I trained my model with some specific 2 lakhs of parallel sentences. The corpus has good long sentences. When I am testing those sentences which are related to my training data domain I am getting good result even for longer sentences(probably because my training corpus is also composed of long sentences). But one thing I dont understand is why my model is not able is not able to translate some very basic sentences like Where are you going? What is my name? etc. Surely, these vocabulary will be there in the training data if not the whole sentences. Any particular reason for such behaviour
I recommend using translation memory.
There’s nothing like TR when you process short sentences.
could please elaborate about it.
Translation Memories (TMs) are databases of paired sentences that have been pre-translated. During the translation process, TM entries are matched with sentences in the source text.
It’s a database that translates things like short dialog sentences in advance.
What Park suggests is if you are developing a complete system that offers translation, you can check in a Translation Memory (basically your original dataset as source and target segments) first to see if the sentence to be translated (short, long, or whatever) is available as is. In this case, you might need to use some similarity/matching algorithm like Edit Distance to match also fuzzy matches that are slightly different than the source. This is a brilliant solution, and many MT professionals use similar solutions, but maybe it is not your question.

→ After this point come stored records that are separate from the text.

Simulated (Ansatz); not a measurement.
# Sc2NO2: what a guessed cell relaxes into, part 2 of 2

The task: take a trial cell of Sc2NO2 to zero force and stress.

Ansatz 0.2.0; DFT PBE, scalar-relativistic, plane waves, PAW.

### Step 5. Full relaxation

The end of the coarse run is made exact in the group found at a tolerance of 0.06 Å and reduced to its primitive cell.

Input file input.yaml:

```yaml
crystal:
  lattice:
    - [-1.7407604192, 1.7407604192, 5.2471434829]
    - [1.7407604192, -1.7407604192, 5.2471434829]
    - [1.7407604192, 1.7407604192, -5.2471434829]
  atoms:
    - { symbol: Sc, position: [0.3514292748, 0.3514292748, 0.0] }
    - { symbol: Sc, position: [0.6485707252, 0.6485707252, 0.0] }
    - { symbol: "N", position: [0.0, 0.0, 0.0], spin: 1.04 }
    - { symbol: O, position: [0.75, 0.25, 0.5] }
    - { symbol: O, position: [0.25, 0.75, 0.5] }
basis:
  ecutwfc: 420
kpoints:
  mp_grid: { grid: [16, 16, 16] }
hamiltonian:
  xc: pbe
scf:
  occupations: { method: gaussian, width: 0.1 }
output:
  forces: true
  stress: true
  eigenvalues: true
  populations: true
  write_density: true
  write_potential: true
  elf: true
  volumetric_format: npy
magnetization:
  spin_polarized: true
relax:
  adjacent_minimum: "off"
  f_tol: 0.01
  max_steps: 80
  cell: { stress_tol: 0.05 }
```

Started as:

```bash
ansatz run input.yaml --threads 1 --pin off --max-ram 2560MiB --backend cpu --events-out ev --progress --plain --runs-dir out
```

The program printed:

Your question is how to solve this in OpenNMT. As you said, as your model is trained on long sentences, it gives good translations with long sentences. So simply the solution to get good translations with short sentences is to add shorter sentences (maybe split from longer ones) to your training dataset. When I did that, I got better translations for shorter sentences, but when I exaggerated in adding too many short phrases (I extracted several possibilities), some translations included unnecessary words and the overall BLEU was lower. So to conclude, you need short sentences/phrases in your training dataset; however, do not exaggerate by adding too many short sentences that are much more than the original number of long sentences, especially if your domain usually has more long sentences than short ones. It is a tradeoff; so you have to identify your priorities.
If you want to add more short sentence pairs from another corpus, then you could try to treat it as multi-domain adaption. First try to add labeled, short sentences to your existing model. Perhaps it will increase the translation quality of longer sentences with no label through parameter sharing.